Apache Avro is an open source project providing a data serialization framework and data exchange services often used in the context of Apache Kafka and Apache Hadoop, to facilitate the exchange of big data between applications. It is also used for efficient storage in Apache Hive or Oracle for NoSQL, or as a data source in Apache Spark or Apache NiFi.
It is a row-oriented object container storage format and is language-independent. Avro uses JSON to define the schema and data types, allowing for convenient schema evolution. The data storage is compact and efficient, with both the data itself and the data definition being stored in one message or file, meaning that a serialized item can be read without knowing the schema ahead of time.
An Avro container file consists of a header and one or multiple file storage blocks. The header contains the file metadata including the storage blocks schema definition. Avro follows its own standards for defining schemas, expressed in JSON.

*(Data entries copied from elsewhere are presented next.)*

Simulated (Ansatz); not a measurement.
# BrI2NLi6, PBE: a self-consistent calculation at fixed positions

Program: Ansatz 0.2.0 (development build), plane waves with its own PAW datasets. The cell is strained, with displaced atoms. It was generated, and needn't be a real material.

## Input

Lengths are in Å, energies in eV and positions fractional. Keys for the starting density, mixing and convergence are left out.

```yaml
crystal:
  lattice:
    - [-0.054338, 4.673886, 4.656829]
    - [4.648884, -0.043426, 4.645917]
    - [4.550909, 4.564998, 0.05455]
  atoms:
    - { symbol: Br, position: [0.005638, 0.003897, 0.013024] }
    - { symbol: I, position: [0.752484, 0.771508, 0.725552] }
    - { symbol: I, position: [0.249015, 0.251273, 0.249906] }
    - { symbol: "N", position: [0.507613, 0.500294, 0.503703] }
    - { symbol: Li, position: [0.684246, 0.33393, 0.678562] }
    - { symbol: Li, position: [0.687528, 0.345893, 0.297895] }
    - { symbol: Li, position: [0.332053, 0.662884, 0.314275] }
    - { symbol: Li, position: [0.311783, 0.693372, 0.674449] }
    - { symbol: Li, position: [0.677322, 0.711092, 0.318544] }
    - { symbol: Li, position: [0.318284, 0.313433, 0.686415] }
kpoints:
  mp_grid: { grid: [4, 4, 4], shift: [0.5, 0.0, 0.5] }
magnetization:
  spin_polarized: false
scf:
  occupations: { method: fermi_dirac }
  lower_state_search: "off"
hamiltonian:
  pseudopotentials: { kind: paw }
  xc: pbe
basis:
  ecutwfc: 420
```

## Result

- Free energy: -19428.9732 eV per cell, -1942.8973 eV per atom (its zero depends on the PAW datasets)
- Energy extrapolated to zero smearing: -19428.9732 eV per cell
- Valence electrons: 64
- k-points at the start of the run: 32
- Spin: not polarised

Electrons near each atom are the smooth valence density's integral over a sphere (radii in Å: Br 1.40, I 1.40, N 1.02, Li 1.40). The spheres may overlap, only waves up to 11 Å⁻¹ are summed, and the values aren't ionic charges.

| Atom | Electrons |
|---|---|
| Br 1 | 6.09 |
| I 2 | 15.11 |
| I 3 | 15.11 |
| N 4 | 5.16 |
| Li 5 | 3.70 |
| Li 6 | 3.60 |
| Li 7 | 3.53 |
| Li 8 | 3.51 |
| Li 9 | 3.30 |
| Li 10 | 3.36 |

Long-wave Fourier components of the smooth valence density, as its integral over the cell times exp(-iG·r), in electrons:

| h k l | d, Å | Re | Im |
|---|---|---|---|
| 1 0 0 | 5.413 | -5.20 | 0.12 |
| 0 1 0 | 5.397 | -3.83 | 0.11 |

Avro schema provides future-proof robustness in streaming architectures like Kafka, when producers and an unknown number of consumers evolve on a different timeline. Avro schemas support evolution of the metadata and are self-documenting the data, making it future-proof and more robust.
Producers and consumers are further decoupled by defining constraints for the way schemas are allowed to evolve over time. These evolution rules can be published in a schema registry, as provided by Confluent, HortonWorks, or NiFi. With a schema registry, you may also increase memory and network efficiency by sending a schema reference ID in the registry instead of repeating the schema itself with each message.